It is not always a bed of roses for gifted people, especially as children. It is essential that one develops their talents in every sense. In Pune, one school has taken the step to help gifted children in their school understand their hidden talent. The Kaveri Gifted Education Centre has been started by Kaveri Group of Institutes in collaboration with Mensa India, Pune Chapter. Their aim is simple – meet the special needs of the gifted students in our educational system. Though the basic programme was running successfully since 2009, the centre was launched on February 8 and will also be available for all Pune schools. The inauguration took place at Smt Shakuntala Jagannath Shetty Auditorium, Dr Kalmadi Shamrao High School.

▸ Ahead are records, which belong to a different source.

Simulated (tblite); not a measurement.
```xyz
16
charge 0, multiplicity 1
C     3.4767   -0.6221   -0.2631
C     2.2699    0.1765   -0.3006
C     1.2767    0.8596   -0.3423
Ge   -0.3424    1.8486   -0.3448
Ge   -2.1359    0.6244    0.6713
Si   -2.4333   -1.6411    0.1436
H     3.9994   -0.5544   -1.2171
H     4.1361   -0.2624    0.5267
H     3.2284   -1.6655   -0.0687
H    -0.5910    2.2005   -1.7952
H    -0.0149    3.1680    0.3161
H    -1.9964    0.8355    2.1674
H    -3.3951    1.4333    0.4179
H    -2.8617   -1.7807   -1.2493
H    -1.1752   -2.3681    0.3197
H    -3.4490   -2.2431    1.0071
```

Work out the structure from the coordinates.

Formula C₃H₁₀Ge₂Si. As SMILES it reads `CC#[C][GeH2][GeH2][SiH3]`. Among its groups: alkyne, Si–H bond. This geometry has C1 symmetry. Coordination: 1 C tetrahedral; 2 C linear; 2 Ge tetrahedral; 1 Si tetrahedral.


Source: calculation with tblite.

Through this centre, the institute would be an epicentre of the programmes and services to be provided to other schools, teachers and parents, in dealing with gifted children. Special Mensa tests will allow them to figure which of the children are gifted. Those scoring 95 per cent and above can go for the support provided by the centre. At the centre’s inauguration, the speakers were Dr Narayan Desai, a part of Mensa India, Sameena Manaswala and Malati Kalmadi, Secretary, Kannada Sangha. The centre is the place to understand children with high potential who are otherwise not given their due, thanks to the rota system. Here, such kids make up to 20 per cent of the students and Mensa is the organisation to take the potential further. The two institutes joined hands last year and kids between 10-13 years will be seen fit to take the tests. Initially, the Renzuli model was used to assess gifted children but with the model being phased out, a standardised model is brought in by Mensa. Malati Kalmadi further adds that such a centre will be great to understand children with such abilities. “Some of these kids do well ahead. This is an intelligence caring institute which looks at the potential of a child. It will help in igniting the gifted mind.”
According to Dr Narayan Desai, the centre is a great way to provide niche to gifted minds. “There are three things involved in education – Dyana, Kriya and Iccha Shakti. The gifted minds lack the last two. The school is an eco-system and if it is not complete, there is unhappiness.” He further adds that they will collaborate with other schools. The centre’s facilities have already got the right attention and four schools have shown interest. Dr Devasena Desai reflects on the fact that classrooms still have way to go, in terms of handling children of all kinds. “Gifted children need to be understood and supported. You have to encourage them, guide them and hear them out. You have to respect their talent. These kids are sensitive to constant criticism or lack of understanding. If they are talented in one field, they might lag somewhere else. Parents need to handle and know their child better.”